US 11,868,413 B2
Methods and servers for ranking digital documents in response to a query
Eduard Mechislavovich Volynets, Minsk (BY); Dzianis Sergeevich Pastushyk, Brest (BY); and Yevgeny Aleksandrovich Grechnikov, Moscow (RU)
Assigned to DIRECT CURSUS TECHNOLOGY L.L.C, Dubai (AE)
Filed by YANDEX EUROPE AG, Lucerne (CH)
Filed on Dec. 16, 2021, as Appl. No. 17/553,099.
Claims priority of application No. 2020142462 (RU), filed on Dec. 22, 2020.
Prior Publication US 2022/0197958 A1, Jun. 23, 2022
Int. Cl. G06F 16/953 (2019.01); G06N 3/08 (2023.01); G06F 16/93 (2019.01); G06N 5/01 (2023.01)

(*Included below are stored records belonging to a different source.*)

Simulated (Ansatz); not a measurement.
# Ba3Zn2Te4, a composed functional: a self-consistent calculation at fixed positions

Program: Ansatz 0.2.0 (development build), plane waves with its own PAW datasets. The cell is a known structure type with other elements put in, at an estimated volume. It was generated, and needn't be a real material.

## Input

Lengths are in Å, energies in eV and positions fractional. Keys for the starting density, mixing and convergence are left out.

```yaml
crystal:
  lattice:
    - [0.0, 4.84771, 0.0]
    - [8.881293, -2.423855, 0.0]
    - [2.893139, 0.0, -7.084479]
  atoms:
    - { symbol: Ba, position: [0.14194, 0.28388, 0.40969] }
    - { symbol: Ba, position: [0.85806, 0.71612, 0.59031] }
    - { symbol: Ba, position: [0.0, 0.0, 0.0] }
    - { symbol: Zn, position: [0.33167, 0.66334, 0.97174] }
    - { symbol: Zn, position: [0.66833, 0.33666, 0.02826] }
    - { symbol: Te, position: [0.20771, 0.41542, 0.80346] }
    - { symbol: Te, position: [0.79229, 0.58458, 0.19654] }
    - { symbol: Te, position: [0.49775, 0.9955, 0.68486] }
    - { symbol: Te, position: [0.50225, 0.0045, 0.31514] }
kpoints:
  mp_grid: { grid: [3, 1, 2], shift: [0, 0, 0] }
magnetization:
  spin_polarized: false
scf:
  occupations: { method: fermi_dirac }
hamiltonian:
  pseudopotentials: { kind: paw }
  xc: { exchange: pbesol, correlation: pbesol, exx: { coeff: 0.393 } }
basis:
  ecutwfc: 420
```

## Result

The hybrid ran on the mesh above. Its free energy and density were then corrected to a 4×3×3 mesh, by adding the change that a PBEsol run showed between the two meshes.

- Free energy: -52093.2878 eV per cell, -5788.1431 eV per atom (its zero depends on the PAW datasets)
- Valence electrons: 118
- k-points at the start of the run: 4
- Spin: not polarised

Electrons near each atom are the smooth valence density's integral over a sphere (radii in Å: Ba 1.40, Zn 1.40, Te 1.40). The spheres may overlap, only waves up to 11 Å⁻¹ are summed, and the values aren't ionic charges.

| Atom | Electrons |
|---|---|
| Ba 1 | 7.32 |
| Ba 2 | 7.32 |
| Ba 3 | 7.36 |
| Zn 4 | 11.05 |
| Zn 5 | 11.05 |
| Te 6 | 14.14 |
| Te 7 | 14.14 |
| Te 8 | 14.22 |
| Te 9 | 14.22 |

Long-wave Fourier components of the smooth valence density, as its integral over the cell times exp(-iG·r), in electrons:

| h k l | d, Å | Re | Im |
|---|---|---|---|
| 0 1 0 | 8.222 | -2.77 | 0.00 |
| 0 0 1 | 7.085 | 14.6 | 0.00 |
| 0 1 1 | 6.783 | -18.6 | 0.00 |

CPC G06F 16/953 (2019.01) [G06F 16/93 (2019.01); G06N 3/08 (2013.01); G06N 5/01 (2023.01)] 16 Claims
OG exemplary drawing
 
1. A method of ranking digital documents in response to a query, the digital documents being potentially relevant to the query having a first term and a second term, the query having been submitted by a user of an electronic device communicatively coupled with a server hosting a search engine, the search engine being associated with an inverted index storing information associated with document-term (DT) pairs, the method executable by the server, the method comprising:
for a given document from a plurality of potentially relevant documents:
accessing the inverted index for retrieving query-independent data for a first DT pair and a second DT pair, the first DT pair having the given document and the first term, the second DT pair having the given document and the second term,
the query-independent data being indicative of (i) a term-specific occurrence of the first term in content associated with the given document and (ii) a term-specific occurrence of the second term in the content associated with the given document;
generating a query-dependent feature using the query-independent data retrieved for the first DT pair and the second DT pair,
the query-dependent feature being indicative of a group occurrence of the first term with the second term in the content associated with the given document;
generating a ranking feature for the given document based on at least the first term, the second term, and the query-dependent feature, the generating the ranking feature for the given document being performed by a Neural Network (NN); and
ranking, by the server, the given document from the plurality of potentially relevant documents based on at least the ranking feature;
wherein the method further comprises training the NN to generate the ranking feature, the training the NN comprising:
generating a training set for a training document-query (DQ) pair to be used during a given training iteration of the NN, the training DQ pair having a training query and a training document, the training document being associated with a label, the label being indicative of relevance of the training document to the training query, the generating comprising:
generating a plurality of training term embeddings based on respective terms from the training query;
accessing the inverted index associated with the search engine for retrieving a plurality of query-independent datasets associated with respective ones of a plurality of training DT pairs,
a given one of the plurality of training DT pairs including the training document and a respective one of the plurality of terms from the training query;
generating a plurality of training feature vectors for the plurality of training DT pairs using the plurality of query-independent datasets;
during a given training iteration of the NN:
inputting, into the NN, the plurality of training term embeddings and the plurality of training feature vectors for generating a predicted ranking feature for the training DQ pair; and
adjusting the NN based on a comparison between the label and the predicted ranking feature so that the NN generates for a given in-use DQ pair a respective predicted ranking feature that is indicative of relevance of a respective in-use document to a respective in-use query.